Brendan Dawes
The Art of Form and Code

Storing and Organising Physical Things with Sortly

Much of my work these days is creating physical installations, often using various components — be they digital or analogue — that I have to store and have easily to hand in the studio. My usual way of storing stuff is by item type, such as having a box, let's say it's marked micro controllers, and putting all my micro-controllers into that box. This is all fine. Then I saw a video about how Amazon store their millions of products and it made me realise I was storing my stuff completely the wrong way.

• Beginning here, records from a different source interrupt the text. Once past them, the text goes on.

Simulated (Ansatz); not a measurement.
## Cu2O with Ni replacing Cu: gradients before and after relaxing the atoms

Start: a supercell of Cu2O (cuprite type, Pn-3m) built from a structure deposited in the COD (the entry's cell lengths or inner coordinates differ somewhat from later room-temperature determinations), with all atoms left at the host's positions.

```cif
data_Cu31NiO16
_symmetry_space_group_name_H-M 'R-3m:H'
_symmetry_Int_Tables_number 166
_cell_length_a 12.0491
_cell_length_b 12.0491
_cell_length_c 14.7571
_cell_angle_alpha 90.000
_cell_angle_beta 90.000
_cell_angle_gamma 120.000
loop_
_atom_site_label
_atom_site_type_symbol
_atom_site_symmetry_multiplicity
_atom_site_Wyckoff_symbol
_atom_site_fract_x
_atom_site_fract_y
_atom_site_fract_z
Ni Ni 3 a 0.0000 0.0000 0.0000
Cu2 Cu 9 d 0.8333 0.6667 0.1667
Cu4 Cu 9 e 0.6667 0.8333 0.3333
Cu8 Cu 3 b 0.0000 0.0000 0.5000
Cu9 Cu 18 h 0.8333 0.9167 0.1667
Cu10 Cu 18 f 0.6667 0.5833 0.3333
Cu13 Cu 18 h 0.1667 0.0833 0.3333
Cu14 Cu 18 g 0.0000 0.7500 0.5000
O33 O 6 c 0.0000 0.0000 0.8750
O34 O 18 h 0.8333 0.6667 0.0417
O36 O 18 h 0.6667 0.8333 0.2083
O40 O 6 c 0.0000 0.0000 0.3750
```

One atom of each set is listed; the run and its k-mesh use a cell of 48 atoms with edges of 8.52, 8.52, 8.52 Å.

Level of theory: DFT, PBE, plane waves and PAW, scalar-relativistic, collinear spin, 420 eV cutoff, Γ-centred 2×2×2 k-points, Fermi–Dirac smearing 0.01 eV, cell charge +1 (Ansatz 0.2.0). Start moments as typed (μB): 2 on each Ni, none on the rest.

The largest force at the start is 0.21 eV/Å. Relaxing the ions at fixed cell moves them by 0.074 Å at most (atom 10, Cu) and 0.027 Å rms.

Amazon doesn't lump together product types. Instead it puts a product on any shelf and then uses a computerised system to make a note of that item, what it is and where to find it. In this way you don't have an overloaded shelf of, for example, headphones whilst the Jesus coaching baseball statue shelf is really sparse.

So I thought that's what I need to do. Forget storing things in boxes pertaining to category type and instead just put them anywhere, as long as I know where that thing is. Yet how can I do that without some crazy Amazon like system?

Sortly

It was then I chanced on Sortly — an app for organising physical things, that lets you take photos of an object and make a note of where that object is. You can even barcode things if you really want to get sophisticated.

I now use this system to store my physical stuff and it works really well. I simply number boxes and then place the items I'm storing inside, adding each to Sortly as I go. I've now used this many many times to find stuff that would have been hard otherwise.

All I need now is some of those cool robots.